The garden of the Musée Rodin, coddled in muslin, inclusive of a black and white checkerboard floor hosted Christian Dior’s Spring 2018 Couture show. Massive body sculptures were hung from the mirrored ceiling. Pre-show, the setting alone was enough to allude to Maria Grazia Chiuri’s nod to Surrealism for Spring 2018.
Maria Grazia Chiuri’s feminist direction led her inspiration research to Leonor Fini- an avant-garde artist once chosen by Christian Dior to exhibit in a gallery. Fini purposed extravagant clothing and headdresses to produce her identity. Her image was representative of regality and power. In correlating these two notions, Maria Grazia Chiuri spoke to this theory, “Surrealism speaks about dreams and the unconscious, and often about women’s bodies. It is very close to fashion.”

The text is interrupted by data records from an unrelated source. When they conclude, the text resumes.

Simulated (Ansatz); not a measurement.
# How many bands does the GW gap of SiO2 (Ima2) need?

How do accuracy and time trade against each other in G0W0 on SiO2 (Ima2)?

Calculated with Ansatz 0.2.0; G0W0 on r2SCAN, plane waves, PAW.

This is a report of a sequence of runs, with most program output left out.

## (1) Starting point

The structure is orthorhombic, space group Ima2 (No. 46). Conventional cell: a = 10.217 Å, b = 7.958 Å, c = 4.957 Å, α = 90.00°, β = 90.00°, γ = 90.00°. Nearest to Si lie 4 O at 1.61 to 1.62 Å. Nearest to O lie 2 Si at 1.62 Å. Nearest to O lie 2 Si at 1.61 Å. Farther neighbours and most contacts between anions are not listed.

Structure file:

Chiuri fabricated the collection primarily in black and white, alluding to the colors of the subconscious. Whilst the palette of the collection remained understated, the couture remained couture. Bold graphics, optical illusions, directional prints spoke to elements of the art genre. Long, tailored coat dresses displayed restraint with a semblance of elegance. Cloudy ecru chiffon, smocking elements, feathered butterflies decorated the unlimited offering of dresses. Masks accented both trouser suits and gowns.
In relating back to Surrealism through feminism, and a moment in the past, Maria Grazia Chiuri’s collection never felt more present. Perhaps it is history repeating itself, or perhaps we have been there all along?